Luckily I didn't need to guide her the whole time, as the blindfoldy part of the costume was removable, but if you go to the trouble of making a costume by hand, you'd better darn well make the most of it and wear it for as long as possible. Thus, I found myself trying to sync up my plans with her plans a bit more than I might have otherwise done.
First lesson from PAX East: Go alone. Or, go with a group of people who really won't care if you ditch them. This wasn't even an issue at Otakon because, even though I went with friends, we all came and went as we pleased, crossed paths from time to time, and occasionally coordinated going to the same video or restaurant together, often at a moment's notice. PAX East, though... we had to structure absolutely everything for going as a couple to work. And when plans fell through, things got very ugly.
Leaving the apartment took longer than expected. We stopped briefly to grab something to eat. We had to wait a while for the first subway train to arrive. (There was no way I'd dare to drive to the convention center; I'd accidentally end up in Maine before finding my way back to the apartment.) We took a few wrong turns out of the subway station on the way to the convention center. The line to get in moved at a dead snail's pace for no apparent reason--they weren't even signing people in at the door; you could just walk in and start roaming about the convention. People were blocking the hallway, gawking at footage of some new video game, as we rushed to the main auditorium so we could hear Wil Wheaton's keynote speech, which started in 15 minutes.
So many little delays.
Wil Wheaton's keynote address was all about feeling at home amongst fellow gamers who don't need to explain their geeky tendencies to one another. At least, that's what I've gathered from other people; standing a mere six people away from the door to the auditorium, our hopes and dreams were cut to shreds when they closed the doors and turned people away, saying there was no more room.

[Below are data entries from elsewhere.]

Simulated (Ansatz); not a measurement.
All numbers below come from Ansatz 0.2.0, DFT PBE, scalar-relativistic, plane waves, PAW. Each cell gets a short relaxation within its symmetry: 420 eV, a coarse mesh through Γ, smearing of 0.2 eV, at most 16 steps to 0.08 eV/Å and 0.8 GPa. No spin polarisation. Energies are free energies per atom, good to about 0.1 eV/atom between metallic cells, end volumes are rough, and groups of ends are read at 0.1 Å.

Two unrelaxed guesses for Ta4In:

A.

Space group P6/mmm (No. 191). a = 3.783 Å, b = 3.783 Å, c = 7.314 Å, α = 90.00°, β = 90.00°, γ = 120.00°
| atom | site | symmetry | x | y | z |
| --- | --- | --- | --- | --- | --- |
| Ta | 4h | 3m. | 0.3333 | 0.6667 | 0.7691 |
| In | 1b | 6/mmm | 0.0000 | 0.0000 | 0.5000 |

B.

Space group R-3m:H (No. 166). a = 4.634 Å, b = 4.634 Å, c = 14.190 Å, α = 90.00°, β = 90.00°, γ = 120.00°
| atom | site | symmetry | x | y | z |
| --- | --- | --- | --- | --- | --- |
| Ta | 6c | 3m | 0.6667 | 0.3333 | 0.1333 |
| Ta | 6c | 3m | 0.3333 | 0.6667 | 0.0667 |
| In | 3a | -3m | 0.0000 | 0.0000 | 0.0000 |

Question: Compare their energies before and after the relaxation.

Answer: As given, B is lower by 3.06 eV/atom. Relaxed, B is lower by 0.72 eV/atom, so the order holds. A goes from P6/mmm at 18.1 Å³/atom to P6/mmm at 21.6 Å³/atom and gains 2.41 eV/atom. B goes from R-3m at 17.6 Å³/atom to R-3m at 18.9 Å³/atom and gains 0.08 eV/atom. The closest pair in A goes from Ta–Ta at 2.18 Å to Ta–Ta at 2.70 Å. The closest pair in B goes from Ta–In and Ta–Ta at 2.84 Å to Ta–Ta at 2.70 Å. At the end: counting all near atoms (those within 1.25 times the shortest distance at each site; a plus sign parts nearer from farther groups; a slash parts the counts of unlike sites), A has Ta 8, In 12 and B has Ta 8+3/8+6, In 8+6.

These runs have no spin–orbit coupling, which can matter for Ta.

Six people from the door. All because I stopped to buy that burrito. Or because we ambled to the train station when we should have sauntered. Or because we paused a moment to admire some guy's really neat woven hat that looked like Mega Man's helmet. So many little delays.
Six people from the door.
In another day or two, I would learn from someone who had been there for the keynote that there were at least ten completely open seats behind him.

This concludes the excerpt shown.